Conversion of a city block in Ljubljana
Basic information
Project Title
Conversion of a city block in Ljubljana
Full project title
Conversion of a city block in Ljubljana - conversion and revitalization of the city block
Category
Prioritising the places and people that need it the most
Project Description
The project aims to define questions and answers to the problems of city blocks and their functionally
mixed structure. It also examines the human perception of public space and its effect on it. The design
strives to apply principles corresponding to the nature of the environment, material, and cultural context, but also human needs and values embodied in architecture and urban planning.
mixed structure. It also examines the human perception of public space and its effect on it. The design
strives to apply principles corresponding to the nature of the environment, material, and cultural context, but also human needs and values embodied in architecture and urban planning.
Geographical Scope
Local
Project Region
Ljubljana, Slovenia
Urban or rural issues
Mainly urban
Physical or other transformations
It refers to a physical transformation of the built environment (hard investment)
EU Programme or fund
No
Description of the project
Summary
The design of the urban - architectural study of the city block serves as an ideological concept of the reconversion of the historic city block of Ljubljana and at the same time offers possible answers to the problem of thickening city centers, the use of vague urban spaces that have lost their significance. The first part of the proposal deals with the solution of micro urbanism of the inner block, which is currently undergoing many building modifications, which eventually led to its devastation and degradation of the environment. The design of urbanism responds to the naturalness of the urban organism, respects its unique context, and aims to create a natural setting that can become part of the site without compromising its original integrity and character. The second part of the design is an architectural study of the Cultural Center with a theatrical scene, whose idea and concept arose as a result of thinking about densifying the city and using the potential of "empty places" to bring new qualities and a new impulse to life. The process also applies the knowledge from the work of Christopher Alexander and his Language of Patterns, as a theoretical basis. The analytical part and the process of work naturally resulted in the program of the cultural center and theater, as a suitable and missing element of the city, which will create a strong center of activity across different age groups and communities. The organization of the material structure of the individual contents and the division of the program answers the questions of urbanism, specific ideas about the functioning of the site, the quality of the environment, and the creation of a positive geometry of public space. The functional content in the center reflects the idea of thickening within the organization of space and creates the organism of the "city in the city". The term thickening is not meant primarily as a formal, but as content, which brings many new, diverse activities to the area addressed.

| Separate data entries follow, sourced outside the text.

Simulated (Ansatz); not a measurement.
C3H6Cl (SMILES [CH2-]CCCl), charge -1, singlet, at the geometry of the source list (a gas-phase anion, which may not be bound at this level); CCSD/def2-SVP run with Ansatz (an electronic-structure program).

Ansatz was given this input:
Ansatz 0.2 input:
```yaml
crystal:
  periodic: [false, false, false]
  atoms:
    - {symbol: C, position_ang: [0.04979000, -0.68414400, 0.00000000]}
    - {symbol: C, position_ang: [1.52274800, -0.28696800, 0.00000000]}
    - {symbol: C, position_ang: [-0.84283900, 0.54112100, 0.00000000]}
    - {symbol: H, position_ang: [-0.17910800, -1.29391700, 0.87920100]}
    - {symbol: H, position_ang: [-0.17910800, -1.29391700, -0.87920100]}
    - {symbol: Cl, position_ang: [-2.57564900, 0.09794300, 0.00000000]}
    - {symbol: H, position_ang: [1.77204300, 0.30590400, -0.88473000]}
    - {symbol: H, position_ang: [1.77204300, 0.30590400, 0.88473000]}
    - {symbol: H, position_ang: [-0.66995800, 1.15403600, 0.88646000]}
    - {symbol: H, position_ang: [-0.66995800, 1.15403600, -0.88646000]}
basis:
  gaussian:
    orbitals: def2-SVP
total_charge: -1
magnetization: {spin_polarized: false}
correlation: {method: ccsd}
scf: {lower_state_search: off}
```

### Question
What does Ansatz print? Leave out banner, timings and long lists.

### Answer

Key objectives for sustainability
The reconversion of a city block in the center of Ljubljana is a theme that aims to explore, learn, and discover principles in the approach to intervention in historical structures. I am trying to understand the complexity of the ever-changing organism and to provide it with possibilities for holistic development and adaptation to contemporary life. The intention is to create integrity, authenticity, and continuity in the urban interiors. Main supporting pillars: 1. DEFINING LOCAL CENTRES - the block is made up of many zones whose character, function, and life in them are diametrically opposed. An important procedure was to define these zones, functional and full of life, and their opposite. The less functional ones became the design zones and interventions to exploit the potential of the lost cities. Places that function are not subject to the required change. The rule has become this: if you are going to build a house in a beautiful place, don't do it, build it where beauty can be brought. 2. THE NATURE OF THE AREA - The city is characterized by the fact that the entire downtown is a pedestrian area. This was true even in the inner city areas until it was affected by the devastation of ongoing construction work that was never completed. A healthy city is a city of short distances and allows pedestrians to move from one place to another within a pleasant walking distance. I am creating a new pedestrian axis in the block that intersects the existing arcade at the point where the new cultural and social functions are concentrated. The area will thus become a new link between downtown spaces. 3. DEFINITION OF SPACE, ITS CHARACTER, AND USE - the design of the completion of the block divides the inner block into smaller courtyards whose character is uniform, but this division allows for separate functional use. These spaces are interconnected and their interconnection with the cultural function provides space for the urban development and community activities in time.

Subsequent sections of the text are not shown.